An algorithm can predict future crimes with 90% accuracy. Here’s why the creator thinks the tech won’t be abused
The AI model was tested across eight cities in the US and predicts future crimes with 80 to 90 per cent accuracy, without falling foul of bias.
Prof Ishanu Chattopadhyay leads the ZeD Lab at the University of Chicago, where he studies algorithms and data. He tells us about the AI he has developed that can forecast crimes being committed days before they actually occur.
Your algorithm successfully predicted crime in US cities a week before they happened. How did you build the algorithm?
The city of Chicago and the seven other cities that we looked at have started putting out crime event logs in the public domain. In Chicago, these are actually updated daily with a week’s delay.
These event logs contain information about what happened, what type of crime it was, where it happened, the latitude, longitude, and a timestamp. In Chicago, we also have information about if there were any arrests made when there were interactions with the police officers.
So we start with this event log and then digitise the city into small areas of about two blocks by two blocks – about 1,000 feet [300 metres] across. And in one of those tiles, we’ll see this time series of these different events, like violent crimes, property crimes, homicides and so on. This results in tens of thousands of time series that are coevolving.

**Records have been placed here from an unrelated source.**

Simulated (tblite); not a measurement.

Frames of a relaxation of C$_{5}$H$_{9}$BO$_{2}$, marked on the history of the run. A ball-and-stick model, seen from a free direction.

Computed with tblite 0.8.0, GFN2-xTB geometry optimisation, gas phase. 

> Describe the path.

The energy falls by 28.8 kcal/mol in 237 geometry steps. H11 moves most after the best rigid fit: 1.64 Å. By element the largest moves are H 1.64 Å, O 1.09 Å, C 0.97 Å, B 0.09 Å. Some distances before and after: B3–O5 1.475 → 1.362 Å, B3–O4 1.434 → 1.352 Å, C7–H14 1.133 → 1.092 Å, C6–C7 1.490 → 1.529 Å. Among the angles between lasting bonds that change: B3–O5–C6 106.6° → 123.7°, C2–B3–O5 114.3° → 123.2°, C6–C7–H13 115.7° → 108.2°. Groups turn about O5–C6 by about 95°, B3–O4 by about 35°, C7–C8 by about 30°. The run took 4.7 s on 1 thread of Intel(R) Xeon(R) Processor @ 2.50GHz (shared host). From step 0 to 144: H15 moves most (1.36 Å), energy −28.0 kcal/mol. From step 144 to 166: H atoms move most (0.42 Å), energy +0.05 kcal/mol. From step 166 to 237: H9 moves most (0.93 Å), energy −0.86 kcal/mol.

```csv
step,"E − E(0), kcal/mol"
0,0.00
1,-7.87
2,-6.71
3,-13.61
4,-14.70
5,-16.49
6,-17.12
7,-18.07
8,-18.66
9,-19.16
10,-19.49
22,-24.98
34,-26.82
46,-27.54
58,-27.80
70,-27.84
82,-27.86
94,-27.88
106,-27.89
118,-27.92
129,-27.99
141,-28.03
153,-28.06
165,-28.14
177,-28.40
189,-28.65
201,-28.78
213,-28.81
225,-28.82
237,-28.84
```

What our algorithm does is look at these coevolving time series, then figures out how they are dependent on one another and how they’re constraining one another – so how they’re shaping one another. That brings up a really complex model.
You can then make predictions on what’s going to happen, say, a week in advance at a particular tile, plus or minus one day. In Chicago, for example, today is Wednesday. Using our algorithm, you can say that next Wednesday, on the intersection of 37th Street and Southwestern Avenue, there would be homicide.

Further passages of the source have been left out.